Let's just say the plot was inspired by de Sade's life, rather than based on it. One nice point, this "Sade" is just as antireligious as the original, but his quips are better: "Your god hung up his own son like a side of veal -- I can only imagine what he'd do to me."
In any case, the character here is a writer locked up in a madhouse, who above all must keep on telling stories (in this case pornographic and/or violent) to live; and an establishment which simultaneously condemns his writing and (very literally) profits from it. The authorities keep taking away his writing instruments (the 'quills' of the title), but he perseveres, using wine, blood, even feces to keep scribbling away.

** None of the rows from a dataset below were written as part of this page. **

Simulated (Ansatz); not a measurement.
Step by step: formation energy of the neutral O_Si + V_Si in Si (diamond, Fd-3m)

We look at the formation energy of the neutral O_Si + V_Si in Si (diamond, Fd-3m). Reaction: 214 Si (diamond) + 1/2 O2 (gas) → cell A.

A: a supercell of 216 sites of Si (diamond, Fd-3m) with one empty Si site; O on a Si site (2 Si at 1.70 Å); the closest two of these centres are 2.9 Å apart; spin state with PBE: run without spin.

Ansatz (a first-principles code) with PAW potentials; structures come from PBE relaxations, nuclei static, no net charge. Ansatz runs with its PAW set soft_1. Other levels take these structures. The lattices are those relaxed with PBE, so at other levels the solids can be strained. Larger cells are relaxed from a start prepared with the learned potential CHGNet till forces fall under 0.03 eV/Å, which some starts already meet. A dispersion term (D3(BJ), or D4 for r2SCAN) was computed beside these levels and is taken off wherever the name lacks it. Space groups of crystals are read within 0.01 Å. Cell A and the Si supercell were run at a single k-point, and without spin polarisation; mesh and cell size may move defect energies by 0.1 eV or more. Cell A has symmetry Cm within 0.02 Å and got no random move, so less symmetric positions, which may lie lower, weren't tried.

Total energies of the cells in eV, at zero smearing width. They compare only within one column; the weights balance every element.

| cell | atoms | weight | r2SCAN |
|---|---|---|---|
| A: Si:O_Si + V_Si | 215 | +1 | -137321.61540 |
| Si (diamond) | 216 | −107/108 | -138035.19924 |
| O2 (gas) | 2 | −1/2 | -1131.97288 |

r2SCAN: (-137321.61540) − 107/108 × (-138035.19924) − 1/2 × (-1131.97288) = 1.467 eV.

I realize they're trying to make some political points here, but they're not well thought out. For example, the virginal Madeline says "If I wasn't such a bad woman on the page, I couldn't be such a good woman in life." This sounds clever but it's not at all true: virgins don't read pornography as part of a program of self-restraint, nor does it seem plausible that it would have this effect. The screenwriter knows this, too, as shown by the carryings-on of some of the minor characters.
Better served is the idea that Sade's writing is no more horrific than the world he lived in, specifically the Terror which followed the French Revolution. This is reflected both in the opening scene (which I won't divulge, but is quite well done) and Sade's excellent line (to Coulmier), "I've been to Hell. You've only read about it in books."
The characters are not particularly complex, but the actors do an excellent job of hiding this. The hardest job is given to Michael Caine, whose character is really a cartoon villain, but he carries it off.
I think I can warn you without 'spoiling' that the film has a nice 'madmen playing telephone through the prison walls' sequence about two-thirds of the way through, but the plot goes disappointingly awry after that.
It should be noted that film owes much -- perhaps too much, there are many near-quotations -- to such wildly diverse sources as "Silence of the Lambs" (gore, mayhem, an imprisoned mad genius), "The Pillow Book" (a mania for writing and reading made flesh), and, most expectably, "Marat/Sade" (the politics of nihilism vs. revolution). It's unfortunate that "Quills" is not as good as any of them.